I made a tool for this aswell:
which works out of the box both for certbot and ACME.sh
However, you have to use static private keys on main certbot ACME client and also transfer the private keys to the sub-servers by sneakernet (USB or similiar)
I made a tool for this aswell:
which works out of the box both for certbot and ACME.sh
However, you have to use static private keys on main certbot ACME client and also transfer the private keys to the sub-servers by sneakernet (USB or similiar)
@sebastiannielsen I moved your post to its own thread. We like each unique problem or topic to be its own. Your tool is very different than the other thread's and it will be clearer if all comments remain with their respective tool.
yeah, its OK, I just didn't know where to place it since its not a "client" but a "server" more. So when someone started a thread about it, I tought it would be better to have all solutions for "distributing certs to subservers" in one place.

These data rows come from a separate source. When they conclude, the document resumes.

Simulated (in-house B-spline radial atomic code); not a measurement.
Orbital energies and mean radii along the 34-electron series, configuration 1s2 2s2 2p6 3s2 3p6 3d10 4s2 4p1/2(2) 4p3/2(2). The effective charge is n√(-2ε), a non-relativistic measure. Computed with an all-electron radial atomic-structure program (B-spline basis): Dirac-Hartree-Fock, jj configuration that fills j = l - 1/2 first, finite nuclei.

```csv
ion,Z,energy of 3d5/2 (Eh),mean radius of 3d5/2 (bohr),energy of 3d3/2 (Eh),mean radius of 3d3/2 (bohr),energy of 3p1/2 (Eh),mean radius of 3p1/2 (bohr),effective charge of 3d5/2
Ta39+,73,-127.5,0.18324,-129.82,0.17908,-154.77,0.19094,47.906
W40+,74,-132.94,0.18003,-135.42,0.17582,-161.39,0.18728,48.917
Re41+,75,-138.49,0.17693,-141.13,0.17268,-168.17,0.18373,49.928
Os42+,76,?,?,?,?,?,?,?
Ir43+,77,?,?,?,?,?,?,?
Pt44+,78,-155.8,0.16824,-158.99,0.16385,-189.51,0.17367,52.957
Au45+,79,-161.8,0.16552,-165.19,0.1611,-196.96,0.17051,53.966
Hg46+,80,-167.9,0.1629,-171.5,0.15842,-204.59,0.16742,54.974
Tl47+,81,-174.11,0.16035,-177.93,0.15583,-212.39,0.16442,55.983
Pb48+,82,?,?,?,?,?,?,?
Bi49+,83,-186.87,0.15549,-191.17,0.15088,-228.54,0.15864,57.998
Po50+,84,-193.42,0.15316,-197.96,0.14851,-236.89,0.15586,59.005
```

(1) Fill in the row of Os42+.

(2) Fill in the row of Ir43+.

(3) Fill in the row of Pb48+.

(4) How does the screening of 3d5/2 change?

It is a reasonable thought but there are numerous threads here that discuss that as well as strategies for large deployments. A place to consolidate tooling beyond ACME clients and monitoring might be useful. But, there isn't a thread, page, or wiki like that.
Interesting! How does the private key part work, do you just re-use the same private key for everything?
I mentioned that in the post - "However, you have to use static private keys on main certbot ACME client and also transfer the private keys to the sub-servers by sneakernet (USB or similiar)"
So you just use a static private key, that you pre-distribute securely.
Using a static private key also enables using TLSA records with 3 1 1 without having to update DNS aswell.